Volume 2, Issue 2, 2014
Invoking Religion in Violent Acts and Rhetoric
Leif C. Tornquist
'This Mighty Struggle for Life': Modernist Protestant Ministers, Biopolitical Violence, and Negative Eugenics in the 1920s United States
Over sixty thousand Americans were sterilized in states that enacted sterilization laws during the first four decades of the twentieth century. American eugenicists supported these laws as part of a negative eugenics crusade to purify the white racial body. Many modernist Protestant ministers also publicly advocated these laws, endorsing them as an effective means for eliminating white degeneracy, enhancing the presence of God in the life of the race, and advancing God’s kingdom on earth. Drawing from pro-eugenic sermons and other writings by modernist ministers, this essay explores the role that modernist Protestantism played in publicly sanctifying the biopolitical violence of sterilization and in shaping a popular religious discourse that bolstered negative eugenic initiatives.

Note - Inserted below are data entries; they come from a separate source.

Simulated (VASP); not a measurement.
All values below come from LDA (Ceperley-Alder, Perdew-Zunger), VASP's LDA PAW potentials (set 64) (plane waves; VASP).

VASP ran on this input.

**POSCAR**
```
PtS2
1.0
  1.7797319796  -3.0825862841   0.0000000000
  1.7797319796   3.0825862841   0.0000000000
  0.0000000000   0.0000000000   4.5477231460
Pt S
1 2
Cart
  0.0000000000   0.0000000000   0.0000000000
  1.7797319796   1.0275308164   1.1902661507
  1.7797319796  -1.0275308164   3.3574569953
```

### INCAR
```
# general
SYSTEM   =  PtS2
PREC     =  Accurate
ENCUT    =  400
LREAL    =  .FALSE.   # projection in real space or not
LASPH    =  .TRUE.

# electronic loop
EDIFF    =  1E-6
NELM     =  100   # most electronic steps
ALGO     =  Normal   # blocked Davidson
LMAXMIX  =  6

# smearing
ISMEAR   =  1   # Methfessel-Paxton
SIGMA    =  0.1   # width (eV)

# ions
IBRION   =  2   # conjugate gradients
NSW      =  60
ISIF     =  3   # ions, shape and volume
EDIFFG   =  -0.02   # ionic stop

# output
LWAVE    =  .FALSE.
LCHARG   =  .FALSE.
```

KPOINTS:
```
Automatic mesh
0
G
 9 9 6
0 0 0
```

The first section of the essay broadly contextualizes modernist Protestantism as an evolutionary discourse of Christian civilization. The second sketches the development of modernist evolutionary theologies during the nineteenth century. The third focuses on Protestant ministerial support for negative eugenics during the 1920s, demonstrating how modernists popularized sterilization as part of an evolutionary struggle against degeneracy and for the kingdom of God. The essay concludes by arguing that modernist Protestantism was an important religious discourse through which negative eugenic thought and practice found popular expression.